New Delhi, Sep 30 (IANS) The Asian Development Bank (ADB) on Tuesday projected India’s growth at 6.5 per cent for 2025 (FY26) and 2026 (FY27), as it trimmed its growth outlook for developing Asia and the Pacific by 0.1 and 0.2 percentage points for this year and next, respectively, amid the emergence of a new global trade environment shaped by tariffs and updated trade agreements.
India’s GDP grew 7.6 per cent in H1 2025, as higher investment from strong public capital spending, offsets lower net exports and consumption despite firm rural demand, ADB said in a statement.
“Industrial growth likewise improved in India, with manufacturing and construction performing well, offsetting declines in mining and utilities,” the report mentioned.
Manufacturing conditions strengthened in India and most ASEAN economies. Meanwhile, services PMI in India stayed strong, driven by rising demand for travel and recreation services.
“Rice prices are also projected to ease amid favourable weather conditions and record harvests in India, the world’s largest rice exporter,” said the report.

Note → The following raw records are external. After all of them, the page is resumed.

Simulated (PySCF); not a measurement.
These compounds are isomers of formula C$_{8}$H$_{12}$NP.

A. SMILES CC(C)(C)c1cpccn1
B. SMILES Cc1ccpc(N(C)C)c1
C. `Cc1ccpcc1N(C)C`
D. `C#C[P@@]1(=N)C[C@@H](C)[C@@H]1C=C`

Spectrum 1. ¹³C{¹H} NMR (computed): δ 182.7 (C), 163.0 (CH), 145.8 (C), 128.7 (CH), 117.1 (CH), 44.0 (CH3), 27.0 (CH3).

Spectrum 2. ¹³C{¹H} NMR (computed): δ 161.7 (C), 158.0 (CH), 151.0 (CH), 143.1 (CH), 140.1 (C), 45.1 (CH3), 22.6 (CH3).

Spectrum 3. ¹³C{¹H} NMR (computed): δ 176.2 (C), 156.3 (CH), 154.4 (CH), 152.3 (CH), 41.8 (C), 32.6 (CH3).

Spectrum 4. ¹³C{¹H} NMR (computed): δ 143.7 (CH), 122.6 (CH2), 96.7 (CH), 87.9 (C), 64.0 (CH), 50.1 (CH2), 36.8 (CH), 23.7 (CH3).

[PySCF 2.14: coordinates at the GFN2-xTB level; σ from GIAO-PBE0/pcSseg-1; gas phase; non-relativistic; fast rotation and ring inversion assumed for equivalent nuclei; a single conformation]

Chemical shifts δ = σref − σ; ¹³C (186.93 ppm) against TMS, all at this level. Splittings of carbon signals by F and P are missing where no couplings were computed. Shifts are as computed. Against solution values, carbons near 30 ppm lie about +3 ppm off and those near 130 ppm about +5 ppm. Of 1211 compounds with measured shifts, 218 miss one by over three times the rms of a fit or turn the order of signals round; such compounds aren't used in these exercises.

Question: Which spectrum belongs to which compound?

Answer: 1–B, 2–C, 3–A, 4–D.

Higher tariffs imposed by the United States and elevated trade uncertainty are expected to weigh on the region’s growth.
Inflation will continue to ease to 1.7 per cent this year amid lower prices for food and energy, before increasing modestly to 2.1 per cent next year as food prices normalise.
In India, CPI inflation stood at 2.07 per cent in August, remaining significantly lower than the 3.7 per cent reported a year ago. Food prices continued to decline for the third consecutive month, decreasing 0.7 per cent year-on-year, primarily due to lower costs for vegetables, pulses, and spices.
“US tariffs have settled at historically high rates and global trade uncertainty remains at elevated levels,” said ADB Chief Economist Albert Park.
“Growth in developing Asia and the Pacific has remained resilient this year thanks to strong exports and robust domestic demand, but the worsened external environment is impacting the outlook. Amid the new global trade environment, it’s crucial for governments to continue promoting sound macroeconomic management, openness, and further regional integration,” Park added.
Growth forecasts for the People’s Republic of China (PRC) remain unchanged, as policy support is expected to cushion the impact of higher tariffs and continued weakness in the property market. The PRC’s economy is projected to expand by 4.7 per cent this year and 4.3 per cent next year.
Economies in Southeast Asia are seeing the largest downgrades to growth forecasts amid weaker global demand and elevated trade uncertainty. Growth in the subregion is now projected at 4.3 per cent for 2025, and the same for 2026 — down 0.4 percentage points for each year compared with April’s forecasts.